Even companies facing no immediate liquidation pressure face scrutiny, disclosure challenges, and potential turbulence in the financial marketplace. The sequence of events this past week involving Scottish Re Group illustrates just how volatile current circumstances are for any company holding material amounts of subprime mortgage-backed securities. In connection with its quarterly earnings release (here), Scottish Re provided information relating to its investment holdings in mortgage-backed securities. In supplemental disclosures (here) detailing its mortgage-backed securities investments, Scottish Re disclosed that within its $11 billion investment portfolio (amortized cost valuation), it holds subprime asset backed securities valued at $2.1 billion (about 19.1% of its investment assets) and another $1 billion (or 9.3% of investment assets) in Alt-A loans. (Alt-A loans are designed for borrowers with cleaner credit records, but with other issues that mean the borrowers provided fewer documents.)

In its quarterly earnings release, the company said that the market for these mortgage-backed securities has become “increasingly illiquid and unbalanced with an absence of buyers, causing prices to be well below what we and our third-party managers regard as their true fundamental value.” The financial market’s reaction to the disclosure of the company’s mortgage investment risk was sharp and harsh – the company’s share price dropped 28% in one day. (On Friday, the company’s share price did recover 9.45%.)

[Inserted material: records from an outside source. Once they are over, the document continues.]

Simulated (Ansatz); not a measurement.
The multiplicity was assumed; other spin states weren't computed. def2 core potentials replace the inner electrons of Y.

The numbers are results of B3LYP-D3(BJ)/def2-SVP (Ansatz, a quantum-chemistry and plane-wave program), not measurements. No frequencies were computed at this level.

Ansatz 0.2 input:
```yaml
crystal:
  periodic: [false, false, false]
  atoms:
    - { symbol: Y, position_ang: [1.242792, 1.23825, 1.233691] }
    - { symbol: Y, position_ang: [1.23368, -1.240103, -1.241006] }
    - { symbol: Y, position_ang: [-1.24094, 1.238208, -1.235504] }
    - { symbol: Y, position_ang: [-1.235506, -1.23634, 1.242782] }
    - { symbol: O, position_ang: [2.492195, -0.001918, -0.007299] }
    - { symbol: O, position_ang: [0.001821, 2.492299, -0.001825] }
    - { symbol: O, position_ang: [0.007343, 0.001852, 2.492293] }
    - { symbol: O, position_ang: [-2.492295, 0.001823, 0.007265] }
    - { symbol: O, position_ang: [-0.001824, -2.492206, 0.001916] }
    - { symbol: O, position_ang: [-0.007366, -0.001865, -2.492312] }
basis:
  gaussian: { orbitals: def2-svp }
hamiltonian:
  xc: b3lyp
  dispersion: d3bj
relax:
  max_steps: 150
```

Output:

So – if there are $1.08 trillion in mortgage backed securities out there, there are numerous other entities whose balance sheets, like that of Scottish Re, carry a substantial mortgage investment risk. A senior official at one of the federal regulatory agencies told me that the process of trying to figure out where that risk is like a “very complicated game of ‘Where’s Waldo?‘.” There will be other companies making other disclosures like that of Scottish Re, but there will also be other companies who will quietly bump along, carrying the asset at the acquisition cost and counting on the marketplace for mortgage backed securities to reach some sort of equilibrium before the moment of truth. Either way, there is risk , but those companies that are not forthcoming or that soft-pedal the information face an unknown risk of greater hazards down the road.

These concerns are even more complex than may immediately meet the eye, as the balance sheet valuation issue is not limited to just asset-backed securities themselves. For example, insurance giant American International Group found itself providing extensive explanations (see the August 13. 2007 Wall Street Journal article here) of its exposure to certain kinds of insurance contracts called credit default swaps the company has issued to insure pools of collateralized debt obligations (CDOs) backed by mortgages. AIG apparently has written $465 billion in credit default swaps since 1998, about $64 billion of which is linked to multisector CDOs containing subprime debt. Accounting for these derivative instruments requires AIG to mark these instruments to market. The company says it has not changed the value of these instruments on their books since the first quarter of this year.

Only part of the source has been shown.